1992: Retired But as Busy as Ever
When we first wrote about her in 1992, we mentioned Freddie Groomes’ daily habit of waking up at 5 a.m. for a 5-mile walk around the Florida A&M University track in preparation for the busy day ahead.
“It’s a real stressbuster and a real shot in the arm for me,” Groomes told writer Ann Morrow. “This energetic start helps set the tone for her fast-paced job as executive assistant to the president at Florida State University — a resource person for the administration,” Morrow wrote. For the past 20 years, Groomes has been unwavering in her goal of championing the cause of equal opportunity for ethnic minorities, women and the disabled.
Today, Groomes walks 3 miles three times a week and bikes 5 miles twice a week with her husband, Dennis McLendon Sr. She is retired, but that doesn’t mean she’s slowing down.
“I’m a member of Alpha Kappa Alpha Sorority, and I serve on their national board,” she said. “And that keeps me pretty busy. I’m also on the board of trustees at Edward Waters College in Jacksonville. And I serve on the board of trustees at my church, Bethel AME. I’m a member of the Capital Women’s Network, and I serve on the executive board there. And I’m a member of The Drifters Inc. (an African-American women’s service organization), and I’m vice president.”
Groomes landed the position of executive assistant to then president Stanley Marshall in 1972 after being recommended for it by the dean of the College of Education.
“I was a graduate student working on my Ph.D. and became very active as a student advocate for enhancing the representation of minorities and women in the College of Education,” she says.
She ended up holding the position for 32 years.

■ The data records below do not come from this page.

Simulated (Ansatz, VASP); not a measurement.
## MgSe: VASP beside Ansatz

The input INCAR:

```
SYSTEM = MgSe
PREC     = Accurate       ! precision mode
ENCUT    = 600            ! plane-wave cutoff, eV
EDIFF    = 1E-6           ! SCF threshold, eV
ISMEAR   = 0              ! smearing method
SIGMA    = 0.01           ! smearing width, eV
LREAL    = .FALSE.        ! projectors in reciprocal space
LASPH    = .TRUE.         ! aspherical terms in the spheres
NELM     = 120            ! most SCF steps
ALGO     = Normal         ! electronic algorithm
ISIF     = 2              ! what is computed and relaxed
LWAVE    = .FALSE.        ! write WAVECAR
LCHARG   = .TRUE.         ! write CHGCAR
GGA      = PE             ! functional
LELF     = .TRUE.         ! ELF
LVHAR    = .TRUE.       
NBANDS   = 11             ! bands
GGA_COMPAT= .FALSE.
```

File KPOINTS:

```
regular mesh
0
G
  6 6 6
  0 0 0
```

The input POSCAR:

Raising two children who went on to have successful careers is an accomplishment Groomes is proud of, as well as writing her first book, which explores the characteristics that set apart successful leaders in both educational and corporate settings. Successful leaders need to welcome diversity, Groomes said.
“Effective organizations demonstrate their respect for diversity, and for the worth and dignity of all persons,” she says. “That means so much. It’s part of my personal philosophy.”